"It's 1996, and less than half of all American high school students have ever used the Internet.
"Emma just got her first computer and an America Online CD-ROM.
"Josh is her best friend.they power up and log on -- and discover themselves on Facebook, fifteen years in the future."
I loved it, The Future of Us, by Jay Asher and Carolyn Mackler.
I love that the plot is driven by high school junior Emma's obsession to have a good marriage fifteen years ahead. Emma's motivation is clear: her own parents are divorced and remarried, with lots of complications.
The effects of divorce is just one of the social issues Future explores. There's also homosexuality; stereotypes; teen sex, drinking, drugs.
Who will Emma end up marrying? Will she be happy? What will Emma and Josh do about the future they can see? The six-day mystery unfolds in 65 short chapters, through alternating narrators Emma and Josh. Each chapter is so compelling and fluid that moving through the book is smooth and fast. I never found a good time or place to put it down -- wanted to keep going, had to remind myself to slow down and enjoy each word.
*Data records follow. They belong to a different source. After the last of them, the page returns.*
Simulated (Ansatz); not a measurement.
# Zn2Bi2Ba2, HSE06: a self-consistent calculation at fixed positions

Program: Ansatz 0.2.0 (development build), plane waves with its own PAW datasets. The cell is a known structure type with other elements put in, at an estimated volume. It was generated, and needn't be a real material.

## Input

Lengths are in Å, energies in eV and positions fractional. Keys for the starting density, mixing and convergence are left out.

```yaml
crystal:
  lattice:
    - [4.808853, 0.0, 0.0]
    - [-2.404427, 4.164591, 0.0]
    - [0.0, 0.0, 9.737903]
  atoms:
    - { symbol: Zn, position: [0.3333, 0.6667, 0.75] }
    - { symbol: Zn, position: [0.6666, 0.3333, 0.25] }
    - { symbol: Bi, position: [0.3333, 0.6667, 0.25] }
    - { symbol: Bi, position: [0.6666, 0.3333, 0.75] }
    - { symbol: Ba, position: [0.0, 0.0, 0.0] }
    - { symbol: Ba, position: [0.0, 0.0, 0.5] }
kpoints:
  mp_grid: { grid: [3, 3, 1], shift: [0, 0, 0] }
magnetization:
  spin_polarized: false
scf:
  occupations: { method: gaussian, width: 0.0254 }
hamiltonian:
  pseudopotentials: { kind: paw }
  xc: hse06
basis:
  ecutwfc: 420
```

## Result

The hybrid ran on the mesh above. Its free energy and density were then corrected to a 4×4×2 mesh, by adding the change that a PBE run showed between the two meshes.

I can see Mackler's call for respecting individuality and complex family dynamics (The Earth, My Butt, and Other Big Round Things). And there are threads of Asher's theme of how one small "ripple" affects a lot of other people (13 Reasons Why).
While I might have traded out a couple characters for a little more 1996 -- what everyone was wearing/eating/drinking/watching/doing -- I cherished the details, like the songs that "played" in the story, and the "Wayne's World" part, and the problem with Pluto.
The Future of Us is tight and real, funny and sad. These talented writers marry wit and philosophy, delivering a thought-provoking tale of two teens trying to thrive in a quickly-changing world:
"No matter how small the ripple, the most vulnerable part of the future is going to be our children."